NI: Report finds UK legal systems are ‘failing women’
A major report by the Fawcett Society has found that the legal systems across the UK are failing women and in need of fundamental reform.
The report from the Fawcett Society’s Sex Discrimination Law Review (SDLR) Panel also found that violence against women and girls is “endemic” in the UK.
The panel, made up of a team of legal experts and chaired by Dame Laura Cox DBE, a retired English High Court judge, was set up to review the UK’s sex discrimination laws after Brexit. It also considered the effectiveness of current laws and how best to balance the rights of the individual with the responsibilities of the organisation.
Among their recommendations are stronger laws on sexual harassment at work, the criminalisation of “upskirting” (already an offence in Scotland), making misogyny a hate crime, making any breach of a domestic abuse order a criminal offence, and extending protection from pregnancy discrimination to six months after maternity leave ends.
On Northern Ireland, the panel found that sex equality legislation is “significantly behind” the rest of the UK with no Equality Act in place, leaving women in Northern Ireland more directly reliant on EU law.
Sam Smethers, Fawcett Society chief executive said: “Women in Northern Ireland have been badly let down by a political system which has sacrificed their fundamental rights. There should be no difference in basic legal protections and they should also have access to abortion on the same terms as women in the rest of the UK.”

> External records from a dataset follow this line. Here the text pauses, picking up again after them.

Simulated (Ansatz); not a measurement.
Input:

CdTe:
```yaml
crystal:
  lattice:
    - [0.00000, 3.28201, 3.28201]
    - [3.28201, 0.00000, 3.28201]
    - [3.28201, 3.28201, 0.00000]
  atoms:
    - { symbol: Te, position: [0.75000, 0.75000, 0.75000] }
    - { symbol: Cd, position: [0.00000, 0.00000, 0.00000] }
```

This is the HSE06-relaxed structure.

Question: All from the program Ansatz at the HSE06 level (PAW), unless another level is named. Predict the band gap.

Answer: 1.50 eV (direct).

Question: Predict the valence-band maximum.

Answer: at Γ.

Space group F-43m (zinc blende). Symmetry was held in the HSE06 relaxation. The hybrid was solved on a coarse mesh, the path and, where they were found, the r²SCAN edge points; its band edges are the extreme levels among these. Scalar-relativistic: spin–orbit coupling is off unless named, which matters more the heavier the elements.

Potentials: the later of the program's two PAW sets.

Speaking about the report as a whole, Ms Smethers added: “What we see is a deeply misogynistic culture where harassment and abuse are endemic and normalised coupled with a legal system that lets women down because in many cases it doesn’t provide access to justice.”
Dame Laura Cox, chair of the Review Panel, said: “The evidence we received, of increasing levels of violence, abuse and harassment against women, was deeply disturbing.
“A lack of access to justice for such women has wide-ranging implications not only for the women themselves, but also for society as a whole and for public confidence in our justice system.”